Besides, at the time it seemed like a fabulous idea and yet this morning I am very glad that we didn't. I still feel a little unready, physically, due to a procedure that I had performed last Saturday, rather than the birth itself.

I was feeling a little unsure this morning how H felt about the whole thing. I emailed him, hinting around (how lame, I know) and he wrote back that this was by far the best recovery period for him. He said the other two were much more traumatic. He has really come so far.

In fact, my thoughts for the day are in regards to:

The Honeymoon Period

I think that, in contemplating repairing our R, I thought that we would work through our problems and that there would be this wonderful hmoon period where we were crazy for each other and loving every minute of our reconnection.

The reality was that, in the time of us drifting apart, SO many resentments had taken hold that it was nearly impossible to even connect at all, let alone with any kind of good Hmoon vibe.
It took forever to work through those and I suspect there are still a few lying around in the recesses of my brain..who knows about H's.

But this time I am looking forward to a nice period of reconnection for us.

Now, things will not be perfect..I know that. We really are sexually mismatched (as one other poster put it) but it seems MUCH less insurmountable this time than after D2 was born. Back then, I never thought he would desire me again (he was convinced it was a sin, the lunatic). I never thought I would trust him again. ETC ETC.
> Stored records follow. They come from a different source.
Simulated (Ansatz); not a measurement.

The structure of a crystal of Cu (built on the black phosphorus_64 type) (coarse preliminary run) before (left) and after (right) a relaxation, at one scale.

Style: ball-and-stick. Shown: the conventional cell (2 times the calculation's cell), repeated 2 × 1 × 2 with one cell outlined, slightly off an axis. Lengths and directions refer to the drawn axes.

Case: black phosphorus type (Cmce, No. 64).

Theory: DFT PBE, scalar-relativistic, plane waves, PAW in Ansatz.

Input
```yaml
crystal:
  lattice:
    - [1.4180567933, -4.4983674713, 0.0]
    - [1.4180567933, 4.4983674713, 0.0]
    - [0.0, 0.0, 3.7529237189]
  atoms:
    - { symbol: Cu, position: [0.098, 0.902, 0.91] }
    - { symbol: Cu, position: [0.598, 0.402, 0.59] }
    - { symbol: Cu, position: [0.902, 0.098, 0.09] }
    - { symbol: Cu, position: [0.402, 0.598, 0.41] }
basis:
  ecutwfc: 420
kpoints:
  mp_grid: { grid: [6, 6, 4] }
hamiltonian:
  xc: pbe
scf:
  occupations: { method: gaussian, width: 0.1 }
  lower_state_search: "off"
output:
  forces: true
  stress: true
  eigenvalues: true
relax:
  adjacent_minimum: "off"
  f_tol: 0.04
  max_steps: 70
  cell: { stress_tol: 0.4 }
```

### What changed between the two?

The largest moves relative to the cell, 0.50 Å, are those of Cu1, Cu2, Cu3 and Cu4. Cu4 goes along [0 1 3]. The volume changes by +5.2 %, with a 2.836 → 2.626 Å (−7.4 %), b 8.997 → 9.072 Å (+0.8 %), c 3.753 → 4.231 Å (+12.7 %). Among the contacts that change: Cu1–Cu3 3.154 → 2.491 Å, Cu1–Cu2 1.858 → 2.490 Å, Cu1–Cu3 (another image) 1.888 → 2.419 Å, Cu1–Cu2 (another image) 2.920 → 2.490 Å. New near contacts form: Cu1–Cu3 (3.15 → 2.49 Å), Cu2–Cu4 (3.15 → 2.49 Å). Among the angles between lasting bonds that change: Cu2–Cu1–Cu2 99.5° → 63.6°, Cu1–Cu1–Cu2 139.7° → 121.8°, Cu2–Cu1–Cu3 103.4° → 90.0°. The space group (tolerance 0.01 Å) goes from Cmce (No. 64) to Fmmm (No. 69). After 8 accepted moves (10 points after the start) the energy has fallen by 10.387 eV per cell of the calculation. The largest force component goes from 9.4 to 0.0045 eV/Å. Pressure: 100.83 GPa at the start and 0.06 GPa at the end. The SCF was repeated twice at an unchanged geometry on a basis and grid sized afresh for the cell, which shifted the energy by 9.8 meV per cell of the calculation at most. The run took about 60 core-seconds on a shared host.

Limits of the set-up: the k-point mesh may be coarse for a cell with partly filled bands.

There have been so many disappointments but each one paradoxically brings up closer. I was really bummed when he told me that lingerie does nothing for him..it is nothing more than another piece of clothing (remember the So Long, Thong thread, lol). However, now that I know that I can proceed with wearing it if the mood strikes me and will not be disappointed at his lack of reaction. We are finally learning about each other, IOW.

I feel very positive today, but who doesn't the day after they get some action after a loooong drought.